Despite its introduction in 1963, the Remington Model 1100 remains one of the most popular game shotguns around and has seen overall production surpass four million units, besting even the best-selling Browning Auto-5 where autoloading shotguns were concerned. The design was attributed to Wayne Leek and Robert P. Kelley who developed a new recoil-reduction system which made the Model 1100 more manageable to fire. Remington released the Model 1100 in 12-, 16- and 28-gauge forms as well as .410 bore to go along with varying barrel lengths spanning 18- to 30-inches long. The Model 1100 initially debuted in its 12-gauge form in 1963 and this was then followed by the 16- and 20-gauge forms of 1964. The .410 bore arrived in 1969 with the Matched Pair version (.410 bore and 28-gauge) arriving in 1970. At the time of its arrival, the Remington Model 1100 replaced the both the Remington Model 58 ad Model 878 shotguns then available.
As in the successful self-loading/autoloading Browning Auto-5, the Remington Model 1100 made use of an effective gas-operated feature which powered the self-loading mechanism, allowing for semi-automatic repeat fire. The internal arrangement proved very reliable with few malfunctions reported between proper firings and adhered maintenance. The basic civilian-minded Model 1100 featured a limited, though still effective, four-shot tubular magazine to which the operator could chamber a shell and feed a fifth shell into the magazine for a total of five shots. Overall weight was approximately 8lbs when a standard 28-inch barrel was fitted. The general configuration of the firearm was highly conventional with its solid shoulder stock integrating the primary hand grip, a forend for supporting the frontal weight of the weapon and a clean rectangular receiver with side ejection port/cocking handle and underside loading port.
While primarily recognized as a leading "duck-hunting" shotgun (as well as clay, trap and skeet shooting), the Model 1100 was adopted by a select few military- and law enforcement-level agencies including Malaysian special forces and the amphibious minded Mexican Naval Infantry Force. The Model 1100 was also widely used by United States law enforcement since its inception. These versions differed from their civilian kind by adopting a lengthened tubular magazine which brought the standard ammunition count to 11 shells (assuming one was chambered and the magazine topped off). Beyond its acceptance as a military and sporting firearm, the Model 1100 was also highly regarded as a "proper solution" in the realm of home defense. Such was the reach of the Remington product.

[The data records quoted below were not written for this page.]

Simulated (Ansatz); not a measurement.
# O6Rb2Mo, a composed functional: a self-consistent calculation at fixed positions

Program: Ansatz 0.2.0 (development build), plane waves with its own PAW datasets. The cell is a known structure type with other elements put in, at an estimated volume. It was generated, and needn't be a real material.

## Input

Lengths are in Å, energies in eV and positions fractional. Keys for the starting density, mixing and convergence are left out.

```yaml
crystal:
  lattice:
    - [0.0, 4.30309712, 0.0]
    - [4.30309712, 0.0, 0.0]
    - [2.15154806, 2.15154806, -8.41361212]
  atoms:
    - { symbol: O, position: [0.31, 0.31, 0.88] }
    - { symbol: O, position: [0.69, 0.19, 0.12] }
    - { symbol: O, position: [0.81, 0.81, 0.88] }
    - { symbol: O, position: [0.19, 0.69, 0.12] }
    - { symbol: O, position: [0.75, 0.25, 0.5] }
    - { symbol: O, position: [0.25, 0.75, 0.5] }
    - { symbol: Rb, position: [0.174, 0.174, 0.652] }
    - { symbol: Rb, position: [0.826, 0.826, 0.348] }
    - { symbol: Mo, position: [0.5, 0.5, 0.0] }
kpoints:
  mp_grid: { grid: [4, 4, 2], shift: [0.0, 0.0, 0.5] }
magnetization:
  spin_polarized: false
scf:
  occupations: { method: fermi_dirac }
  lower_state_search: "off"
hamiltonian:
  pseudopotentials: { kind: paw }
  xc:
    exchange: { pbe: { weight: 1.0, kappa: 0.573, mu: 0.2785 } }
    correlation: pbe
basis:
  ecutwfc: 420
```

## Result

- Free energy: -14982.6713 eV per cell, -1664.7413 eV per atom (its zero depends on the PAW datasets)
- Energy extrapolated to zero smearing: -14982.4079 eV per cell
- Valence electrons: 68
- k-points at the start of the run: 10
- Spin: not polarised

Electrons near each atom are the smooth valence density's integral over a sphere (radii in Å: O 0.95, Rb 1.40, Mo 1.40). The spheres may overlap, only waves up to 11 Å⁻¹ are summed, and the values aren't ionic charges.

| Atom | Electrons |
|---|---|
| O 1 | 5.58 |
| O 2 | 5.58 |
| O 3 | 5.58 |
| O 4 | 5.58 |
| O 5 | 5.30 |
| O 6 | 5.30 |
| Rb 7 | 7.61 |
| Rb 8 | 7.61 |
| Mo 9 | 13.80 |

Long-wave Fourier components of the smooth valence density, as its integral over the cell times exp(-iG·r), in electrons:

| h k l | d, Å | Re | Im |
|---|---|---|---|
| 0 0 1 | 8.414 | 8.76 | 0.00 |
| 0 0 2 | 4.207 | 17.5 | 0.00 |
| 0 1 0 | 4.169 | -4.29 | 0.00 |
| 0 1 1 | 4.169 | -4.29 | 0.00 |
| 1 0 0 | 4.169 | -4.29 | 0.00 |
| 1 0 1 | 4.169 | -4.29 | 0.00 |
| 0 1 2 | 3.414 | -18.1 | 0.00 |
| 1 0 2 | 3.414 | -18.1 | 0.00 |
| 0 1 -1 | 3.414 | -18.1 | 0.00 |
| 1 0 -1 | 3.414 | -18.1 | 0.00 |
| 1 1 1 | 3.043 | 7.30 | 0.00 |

The Remington Model 1100 remains as popular as ever today as it did in its heyday. Remington currently (2013) offers its Model 1100 through the following forms: Model 1100 50th Anniversary Limited Edition, Model 1100 Competition Synthetic (in silver and black finish), Model 1100 Classic Trap, Model 1100 Competition, Model 1100 Premier Sporting Series, Model 1100 Sporting Series and Model 1100 TAC 4 (in all-black finish).